From his fitted tuxedo jackets and carnations to the sometimes sequin-studded slippers to the occasional foxtail key chain, Newton's outfits make just as big of a statement as his spectacular moves.
Let Mark Anthony Green, the "Style Guy" from GQ Magazine, explain.
"Cam's style is a lot like his style of play," Green told ESPN.com. "I know that seems a little cliché, but it really, really is. It's brash. It's a little peacocky. It's boastful, especially when he does his very preppy Southern thing as a Southern guy.
"But for the most part it's pretty good. Everything fits good. He wears a suit better than any football player in the league."

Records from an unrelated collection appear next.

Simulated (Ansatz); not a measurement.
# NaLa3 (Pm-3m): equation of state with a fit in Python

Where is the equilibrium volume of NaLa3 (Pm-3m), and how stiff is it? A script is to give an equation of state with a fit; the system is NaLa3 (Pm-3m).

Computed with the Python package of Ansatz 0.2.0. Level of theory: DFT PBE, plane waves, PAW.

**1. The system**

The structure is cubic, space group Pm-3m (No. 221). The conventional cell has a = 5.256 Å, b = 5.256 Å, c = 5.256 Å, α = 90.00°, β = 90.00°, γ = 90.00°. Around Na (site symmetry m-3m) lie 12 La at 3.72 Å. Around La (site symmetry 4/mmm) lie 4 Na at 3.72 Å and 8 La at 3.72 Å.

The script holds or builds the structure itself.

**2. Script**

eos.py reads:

Brady gets Green's vote for the long haul because, like his game on the field, he's consistent. He rarely misses. But for this season the vote goes to Newton, who dares to be different. He's not afraid to take chances.
Newton chose not to be interviewed for this article because his focus is on helping the Panthers (15-1) win a Super Bowl, starting with Sunday's divisional playoff game against Seattle. But Newton admitted earlier in the season that he wants NFL players to get recognition for their clothing, like NBA stars do.
That has been Newton's goal since he signed a 2012 deal with Belk to design his own line of clothes, known as MADE Cam Newton.
"He wants to be a trendsetter," said John Thomas, Belk's executive vice president for private brands and brand management. "We've talked with Cam about how the NBA has this reputation, especially in the playoffs, where there are websites that's sole purpose is to report what is worn to the game.
"He wondered why the NFL hasn't picked up on that."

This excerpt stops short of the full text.